This isn’t the first time Mitt Romney has distanced himself from the man who might win the Republican presidential nomination. While the story of George Romney walking out of the 1964 Republican National Convention may have been embellished, the Romneys did stand against Barry Goldwater on civil rights.
The younger Romney’s rebuke of GOP front-runner Donald Trump is even more significant. George Romney tried and failed to win his party’s presidential nomination. Mitt Romney was the Republican nominee in 2012.
The former Massachusetts governor’s move is virtually unprecedented, certainly in the modern primary process: the titular head of a major party denouncing the man who has won the most votes in that party’s primaries as a phony and fraud. While he paid tribute to Ronald Reagan’s speech on behalf of Goldwater, Romney’s remarks contained shades of 1964.
It comes at a time when Republicans across the ideological spectrum, including both establishment moderates and movement conservatives, are starting to rise up against Trump. If Trump prevails, this might be the first time since Goldwater when a significant number of Republican leaders refuse to endorse the nominee.
Even before Trump failed to disavow the racist David Duke and the Ku Klux Klan in an interview, a move Romney described as “disqualifying,” there were concerns that the billionaire would hurt the party as badly with minority voters as Goldwater did, without any of the benefits of advancing conservatism or limited government inside the Republican Party.
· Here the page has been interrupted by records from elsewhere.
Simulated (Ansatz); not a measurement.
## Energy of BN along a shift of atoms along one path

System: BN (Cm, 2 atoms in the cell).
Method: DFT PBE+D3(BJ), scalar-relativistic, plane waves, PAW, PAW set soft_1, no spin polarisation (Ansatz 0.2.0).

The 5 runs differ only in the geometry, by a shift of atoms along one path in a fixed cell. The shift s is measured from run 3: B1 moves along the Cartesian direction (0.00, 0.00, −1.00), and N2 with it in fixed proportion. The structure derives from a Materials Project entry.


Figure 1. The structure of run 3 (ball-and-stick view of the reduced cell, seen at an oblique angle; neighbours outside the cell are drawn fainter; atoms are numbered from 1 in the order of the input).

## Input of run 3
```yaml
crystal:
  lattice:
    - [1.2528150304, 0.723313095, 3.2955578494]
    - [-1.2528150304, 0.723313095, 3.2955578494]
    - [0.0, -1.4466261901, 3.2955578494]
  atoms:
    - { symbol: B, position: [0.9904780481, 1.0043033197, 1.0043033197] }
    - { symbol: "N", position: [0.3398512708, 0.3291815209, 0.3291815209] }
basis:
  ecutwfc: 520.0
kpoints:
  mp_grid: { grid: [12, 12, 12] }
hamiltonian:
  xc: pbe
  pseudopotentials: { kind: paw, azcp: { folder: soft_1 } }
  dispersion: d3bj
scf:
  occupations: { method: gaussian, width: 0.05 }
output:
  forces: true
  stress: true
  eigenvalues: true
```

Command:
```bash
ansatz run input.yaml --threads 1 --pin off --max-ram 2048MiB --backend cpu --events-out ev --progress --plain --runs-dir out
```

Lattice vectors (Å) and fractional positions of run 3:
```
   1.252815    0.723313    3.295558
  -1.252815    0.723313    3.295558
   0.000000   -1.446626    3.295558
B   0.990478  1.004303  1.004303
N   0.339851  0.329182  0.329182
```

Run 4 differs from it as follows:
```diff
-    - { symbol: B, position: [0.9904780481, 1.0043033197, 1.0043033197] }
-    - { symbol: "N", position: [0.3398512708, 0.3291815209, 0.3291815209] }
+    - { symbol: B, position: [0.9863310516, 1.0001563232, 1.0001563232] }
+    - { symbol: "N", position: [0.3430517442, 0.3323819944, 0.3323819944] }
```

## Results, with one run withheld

After African-American voters shifted to the Democratic Party during the New Deal era, they continued to vote Republican by the same percentages that Hispanics do today. Richard Nixon won 32 percent of the black vote in 1960. After the party nominated Goldwater four years later, one of only six GOP senators who voted against the Civil Rights Act of 1964, that share tumbled to 6 percent.
Republican presidential candidates have never received more than half of Nixon’s 1960 share of the black vote in any subsequent election. Some party leaders fear Trump will similarly reduce the Republican share of the Hispanic vote going forward.
Romney’s Trump critique wasn’t limited to any one issue. He talked about the billionaire’s vulgarity and personal character, his foreign policy, his favorable comments about Vladimir Putin and attacks on George W. Bush and John McCain, his temperament and Twitter habits.
Why is Romney acting now? Normally at this point in the campaign, the candidate who has won two-thirds of the states that have voted there is a rallying around the front-runner. Romney and other Republican leaders are trying to prevent Trump from gaining that aura of inevitability.
Romney called on Republicans to vote for whichever major candidate — Marco Rubio, Ted Cruz or John Kasich — has the best chance of stopping Trump in any given state.
Whether this has any impact on how Republicans vote remains to be seen. Pat Buchanan recently observed that even though Goldwater lost in a landslide in 1964, it was Goldwater endorsers Nixon and Reagan who eventually became president.
But it will help delay any move by party elders to treat Trump as the probable nominee unless and until the delegate math absolutely requires it.